/LCSGK

Primary LanguagePython

LCS Graph Kernel

This is a repository for the source code of our paper LCS Graph Kernel Based on Wasserstein Distance in Longest Common Subsequence Metric Space (Journal of Signal Processing, 2021), which is available here.

As decribed in our paper, we implement an LCS graph kernel which is based on the longest common subsequence (LCS) similarity of shortest path sequences. We also apply several strategies to reduce the computational complexity. If you are intereseted in the details, please check them out in our paper.

Note that the original implementation in our paper (LCS implementation) does not support graphs with continuous node/edge attributes, because of the limitation of the LCS. But a good news is that we implemented a new version (DTW implementation) by using the dynamic time warping (DTW), which make it support the continuous attributes well. This repository includes both of the LCS and the DTW implementations.

If you have any question, please feel free to contact me. koukenmei@toki.waseda.jp

Dependencies

The code is successfully tested by using Python 3.7 on Windows 10. It relies on the following dependencies:

  • numpy (>=1.18.1)
  • scipy (>=1.4.1)
  • scikit-learn (>=0.22.1)
  • pylcs (>=0.06)
  • tqdm (>=4.42.1)
  • POT (>=0.7.0)
  • dtw-python (>=1.1.4)
  • torch-geometric (>=1.6.3)

Run the experiment

In the simplest instance, you can run the experiment script 'main.py' as follows:

python3 main.py

which will run the FLCS kernel (LCS implementation) on the MUTAG dataset as default.

To manage the experimental settings, we implement a class "exTask", which is in a list variable "tasklist" (you can check in the "main.py"). Here are several examples to change the settings:

exTask(all_methods['LCSkernel'],
{'s':[0.5],'rho':[0.2],'ot_maxIter':50,'ot_epsilon':0.01,'dist_mode':'euclidean','method':'LCS'},
['PTC_MR'])

which runs the FLCS kernel (LCS implementation) on the PTC_MR dataset (about the meaning of parameters, we explain them in the "LCSkernel.py").

exTask(all_methods['LCSkernel'],
{'s':[0.2, 0.5],'rho':[0.2, 0],'ot_maxIter':50,'ot_epsilon':0.01,'dist_mode':'euclidean','method':'LCS'},
['MUTAG','PTC_MR'])

which runs the FLCS kernel (LCS implementation) with 4 combinations of parameters (s = 0.2, rho = 0.2 and s = 0.2, rho = 0 and s = 0.5, rho = 0.2 and s = 0.5, rho = 0) on both of the MUTAG and the PTC_MR datasets.

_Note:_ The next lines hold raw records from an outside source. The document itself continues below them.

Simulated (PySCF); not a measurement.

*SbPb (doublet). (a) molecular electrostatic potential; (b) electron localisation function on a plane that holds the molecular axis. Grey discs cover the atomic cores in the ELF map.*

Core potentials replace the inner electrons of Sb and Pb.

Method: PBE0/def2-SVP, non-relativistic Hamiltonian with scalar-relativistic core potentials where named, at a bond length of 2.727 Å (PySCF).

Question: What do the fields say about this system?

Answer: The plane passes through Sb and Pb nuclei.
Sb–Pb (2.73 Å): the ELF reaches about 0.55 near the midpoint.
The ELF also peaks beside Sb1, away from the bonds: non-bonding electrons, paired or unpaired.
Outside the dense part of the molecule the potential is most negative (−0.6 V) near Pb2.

To run the DTW implementation, you can change the value of "method" item in the parameter dict to a string 'DTW'. Please note that for the DTW implementation, you should set the "dist_mode" item to specify a metric for computing distance of node/edge features. Here we use the Euclidean distance as default.

Citation

If you find this useful, please cite it by using the following Bibtex citation:

@article{huang2021lcs,
 title={LCS graph kernel based on Wasserstein distance in longest common subsequence metric space},
 author={Huang, Jianming and Fang, Zhongxi and Kasai, Hiroyuki},
 journal={Signal Processing},
 volume={189},
 pages={108281},
 year={2021},
 publisher={Elsevier}
}